The
acting is so natural that you would think that you are sitting in on a normal
conversation. Clybourne Park is a play filled with tension and racism in a house
in 1959 and fifty years later. Although
the play is provocative with its racism, the play also has comedy within. The
SpeakEasy Stage Company performed this play in the Stanford Calderwood Pavilion
at the Boston Center for the Arts. Clybourne Park was created by Bruce
Norris in 2010 in response to the play A
Raisin in the Sun written by Lorraine Hansberry in 1959. The house that the
Younger family wants to buy in A Raisin
in the Sun is the house that Clybourne Park takes place in. The first act of Clybourne Park is from the
white owners perspective that are currently getting ready to move and are
selling the house to the black family.
The second act takes places in 2009, fifty years later when the now black
owners of the house are selling to a white family.
The
set was very simply created. There were
no set changes throughout each act because it was always the same house. It was interesting to see the changes between
acts and five decades later. When the
house was still owned by the white folks, the house was neat and charming looking. However, fifty years later when black people
resided in the house, the floor looked scuffed up, there was no nice furniture
anywhere, the front door looked ratty, and there were no other doors; the
bathroom only had a curtain hung in replacement.

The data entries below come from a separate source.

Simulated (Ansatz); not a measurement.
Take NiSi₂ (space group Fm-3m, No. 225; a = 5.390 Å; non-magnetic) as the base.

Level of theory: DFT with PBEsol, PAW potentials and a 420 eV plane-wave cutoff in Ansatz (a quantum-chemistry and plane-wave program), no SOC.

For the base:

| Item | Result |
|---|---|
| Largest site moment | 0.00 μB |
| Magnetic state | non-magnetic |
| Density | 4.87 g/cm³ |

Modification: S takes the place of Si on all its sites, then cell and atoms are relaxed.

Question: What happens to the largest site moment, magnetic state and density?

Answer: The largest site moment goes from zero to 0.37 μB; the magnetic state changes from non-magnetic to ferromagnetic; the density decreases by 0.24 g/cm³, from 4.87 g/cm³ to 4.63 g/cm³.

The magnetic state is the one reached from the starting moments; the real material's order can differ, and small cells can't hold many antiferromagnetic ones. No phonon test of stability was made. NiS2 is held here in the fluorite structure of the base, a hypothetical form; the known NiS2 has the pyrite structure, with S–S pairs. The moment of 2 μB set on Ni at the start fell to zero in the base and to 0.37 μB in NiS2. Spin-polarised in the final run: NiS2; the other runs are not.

Clybourne Park was an interesting and entertaining play
to watch. There were points of
seriousness as goes with any amount of tension, but there was enough comedy to
kept the audience laughing. At one point
in the play everyone was making racist jokes at each other. The characters seem very real in the way they
talked to each other. Both acts started
out portraying what any normal person would see if they looked into a
conversation. However, as the act
progressed the conversation began to get heated as the tension built and
people’s ability to control their temper was broken. It all seemed very real and something that
could happen to anyone at any time.
Clybourne Park is play that will become a classic like Raisin in the Sun. It already won a Tony Award in 2012 for best
play. It was a well-constructed play
with a good balance of seriousness and comedy.
The play keeps people awake and entertained while also leaving the
audience with something to ponder and question on the topic of race.